You may show results obtained with the Matlab Neural Network tool in your paper. However, you should briefly explain what you did. Just saying “I used this toolbox and that is what I got” is no scientific work. On the other hand, you could say “I took the Fourier transform of time series x and here is the spectrum”, as the Fourier transform is a well-defined algorithm which will always produce the same results when applied to the same data sets. With neural networks many things can go wrong because their behavior is not so well-defined. In your case that is especially important given your statement “the software requires an exhaustive set of example bad profiles which we cannot supply”. So how was the network trained without a representative training data set? Did you use any trick nobody else knows?

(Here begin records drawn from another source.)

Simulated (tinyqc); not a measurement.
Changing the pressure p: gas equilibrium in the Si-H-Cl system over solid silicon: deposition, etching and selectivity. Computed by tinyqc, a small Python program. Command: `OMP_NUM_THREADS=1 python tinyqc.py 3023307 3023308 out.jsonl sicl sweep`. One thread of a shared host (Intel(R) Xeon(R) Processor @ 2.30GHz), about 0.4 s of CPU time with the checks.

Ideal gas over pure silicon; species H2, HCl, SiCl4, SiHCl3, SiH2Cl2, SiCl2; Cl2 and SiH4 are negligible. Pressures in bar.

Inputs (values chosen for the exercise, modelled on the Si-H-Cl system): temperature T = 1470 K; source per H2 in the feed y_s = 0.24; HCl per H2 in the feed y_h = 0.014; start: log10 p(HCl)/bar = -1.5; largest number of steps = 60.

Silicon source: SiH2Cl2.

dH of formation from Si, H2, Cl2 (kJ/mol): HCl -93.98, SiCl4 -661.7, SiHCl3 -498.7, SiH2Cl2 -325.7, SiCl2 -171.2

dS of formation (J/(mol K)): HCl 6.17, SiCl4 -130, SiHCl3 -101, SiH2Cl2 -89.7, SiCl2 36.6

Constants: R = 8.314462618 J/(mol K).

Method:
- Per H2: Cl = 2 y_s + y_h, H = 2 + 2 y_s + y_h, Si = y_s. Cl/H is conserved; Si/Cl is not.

Coming up with a precise description of what the neural network did will likely be difficult. For that reason, and because the neural network part is not essential for your paper’s main results, I suggested to remove this part. However, you may insist on showing these results. In that case I will insist on a description of the neural network. That description may be brief, but all essential information which allows someone to repeat your steps must be given.
Line 245: “bad scans” -> “bad profiles”?
Original comment: Lines 267-269: What is the reason for choosing “the point where the signal to noise equals one in the density profile”?
Author: It seems like a reasonable choice for deciding on an arbitrary starting point. We were
motivated by getting temperatures in the UMLT. However, the point is well taken. I’m
aware that other groups use other definitions. It would be good to see a study devoted specifically on this topic.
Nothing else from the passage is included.